She then continues to inform the reader about how these laws are there because they want companies that are religiously affiliated to not have to require coverage for birth control, because it infringes on their rights. While I would have gone on to drag these companies for their unreasonable demands, she does so gracefully and with respect.

After she is done informing the reader about these policies and laws, she goes back to give us images of people who use the pill for reasons that are legitimate, and are our humans rights to obtain legal and accessible healthcare. She ties this all together nicely by acknowledging the culture that she works in: social media. Using hashtags to get the reader to be more involved with the movement.

This article easily informed the reader, condensing the information so that the reader could access it without much trouble. She also connected the information more successfully to the individuals that are affected by these laws. Since she was one of those individuals, it made it easier to hear her concerns and put her voice. It was a good balance between these kinds of styles.

Discourse #1

On the blog post, “Alabama Anti-Marriage Equality Bill Also Hurts Victims of Domestic Abuse,” there is a sense trying to make the information about Alabama’s court decision more accessible to people who are of college age. The whole length of the post is quite short and to the point. While I would have thought there would be more of a voice in this post, I felt it was quite tame. There is only one line that I find kind of pointed, and it is the first sentence, “In an example of post-judicial infantilism, the state of Alabama is doing everything it possibly can to discourage same-sex marriage.” I enjoyed that kind of tone and I wish there was more of it within the post.

Going back to its style, I’d say the style of the blog post is in the higher end of medium. There is some jargon, but not to the point that one couldn’t understand the whole post. I believe that this post tried to use the minimum amount of jargon because it would make the information on the legal matters too dense, and thus they would lose the audience. There is a balance of information and accessibility. I could tell that there is a clear focusing on the issues at hand, and how it could affect other people.

The overall theme is bringing up the history Alabama has with trying to make it harder for same sex individuals to get married, all the ridiculous ways they have tried to do so, then connecting it with how it could affect women. I believe it is a good way to inform people that not following certain laws can affect other individuals besides the ones who are directly affected. While I appreciate condensing the information to a quick blog post that I could read while going from one class to the other, thus keeping me up to date with the current news, I would have liked more personality.

 

Commentary #15

King writes this short novella not as much as to create a sense of fear, but more of a sense of suspense and realization. The main stylistic choice that is the backbone of this story is it’s point of view. It is in retrospective 1st person for most of the story, and it gives us a look not only into the same narrator’s view, but their past self too.

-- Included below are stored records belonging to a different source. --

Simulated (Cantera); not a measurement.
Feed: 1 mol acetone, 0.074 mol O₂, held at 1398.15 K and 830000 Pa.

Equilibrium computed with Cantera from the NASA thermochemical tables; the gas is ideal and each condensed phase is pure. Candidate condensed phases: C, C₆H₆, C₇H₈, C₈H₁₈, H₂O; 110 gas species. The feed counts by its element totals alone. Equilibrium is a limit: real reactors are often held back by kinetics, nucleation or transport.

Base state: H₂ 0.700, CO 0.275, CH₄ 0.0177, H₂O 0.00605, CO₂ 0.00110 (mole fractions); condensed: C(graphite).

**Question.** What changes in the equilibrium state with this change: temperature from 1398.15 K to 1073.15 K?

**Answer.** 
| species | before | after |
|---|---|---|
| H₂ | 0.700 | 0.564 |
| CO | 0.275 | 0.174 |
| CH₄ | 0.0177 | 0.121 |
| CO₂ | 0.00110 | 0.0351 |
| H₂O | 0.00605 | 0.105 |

When looking at this point of view, we can see the author’s thought process. He questions the reality of things that happened. While there might not be an answer, he tries to find ways to come to terms with them, and this is shown through the style. There are a bunch of moments that are created that either are possible occurrences or are lived experiences. These images are so well created, that sometimes it might seem to be true, even though they might be dreams or thoughts. Here there is a blending of the “truth” of the fiction with things that didn’t happen. It brings the question about whether or not the narrator is reliable.

This novella is about the troubles that children face and must continue to live with. The narrator is looking back at his life in a point where things are so completely different, and notices things that connect to his own current life. The style creates an odd journey through his memory, which is laced with nostalgia and remorse, for the past and what could have been.

Commentary #14

Naked Lunch is a book that expresses the nonlinear-ness of our “realities.” One can express their thoughts, or create a fiction, easily by using a linear mode of writing and going through the events in chronological order. Burroughs, however, wants to take the audience on a trip through the haze of a drug affected mind. His style is non-linear, it is constant, and gives different literary devices to create a solid image.

In the first paragraph presented, we hear someone telling the story of another person who taught his “asshole” to talk. Here, there is already a personification of a body part. Then there is a somewhat disturbing image of it having hooks for teeth, which reminds me of a leech. It’s not a pleasant image, but it does have an impact. This is one of the different ways that Burroughs uses his writing to incite a response form the reader. Then we have more images that are funny to even this about. The anus is continuing to talk, and the owner of said anus is trying to stop it.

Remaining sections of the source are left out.